By Larry Schuster
Imagine you were the founder of a company. You knew everything about it.
Could you tell a stranger at a business networking meeting a few key points about the company, so you both could decide quickly if there was something to talk about?
I’ve been in situations where four sentences made the difference between getting hired or rejected.
Expertise alone won’t attract best opportunities. It’s not just company founders and public speakers who could benefit from a focused “less is more” approach. Last week, I spoke with two highly skilled professionals in multinational companies, who told me they had great difficulty in summarizing some issues quickly and to the point in their internal meetings, even when they were just talking with their boss.
"There were investors in that room that evening who did have money to invest if someone could tell a compelling story about their business."

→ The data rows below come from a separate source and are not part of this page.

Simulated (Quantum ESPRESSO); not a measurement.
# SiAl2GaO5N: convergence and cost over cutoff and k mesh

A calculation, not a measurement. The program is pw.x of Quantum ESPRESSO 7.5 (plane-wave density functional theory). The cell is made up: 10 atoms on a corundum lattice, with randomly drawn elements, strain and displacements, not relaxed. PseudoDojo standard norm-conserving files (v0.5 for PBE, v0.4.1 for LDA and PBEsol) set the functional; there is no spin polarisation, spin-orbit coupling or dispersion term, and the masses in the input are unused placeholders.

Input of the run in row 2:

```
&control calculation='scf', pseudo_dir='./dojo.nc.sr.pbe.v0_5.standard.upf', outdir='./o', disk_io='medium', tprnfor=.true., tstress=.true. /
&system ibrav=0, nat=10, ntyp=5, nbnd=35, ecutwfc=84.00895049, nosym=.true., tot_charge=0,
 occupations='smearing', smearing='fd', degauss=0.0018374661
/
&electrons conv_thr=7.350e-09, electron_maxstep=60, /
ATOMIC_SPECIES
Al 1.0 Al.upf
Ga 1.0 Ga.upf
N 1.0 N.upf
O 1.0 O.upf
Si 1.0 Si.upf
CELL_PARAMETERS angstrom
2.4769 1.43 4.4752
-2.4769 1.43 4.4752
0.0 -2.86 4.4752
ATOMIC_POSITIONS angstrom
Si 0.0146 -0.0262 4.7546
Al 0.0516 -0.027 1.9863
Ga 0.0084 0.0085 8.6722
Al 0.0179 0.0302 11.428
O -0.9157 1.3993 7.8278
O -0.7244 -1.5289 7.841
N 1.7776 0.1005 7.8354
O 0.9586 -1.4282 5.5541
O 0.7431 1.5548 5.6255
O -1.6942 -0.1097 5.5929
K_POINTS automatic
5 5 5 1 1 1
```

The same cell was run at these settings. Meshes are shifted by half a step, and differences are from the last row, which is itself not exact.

The answer is usually simple. Imagine what your bosses or listeners need or want to hear and only tell that and nothing more. Unless they ask. Whenever I violated that rule, I killed an opportunity, in both personal and professional relationships. And I’m most impressed by people who follow that rule in conversations with me.
Next time you plan to summarize anything in business, time yourself and finish under 2 minutes and deliver only three points. And that’s about 10 sentences, about three sentences per point.
What are the three points they most need or want to hear? If they want more, fine, as long as they ask for it.
Until then, stand out from the crowd! And do it under two minutes!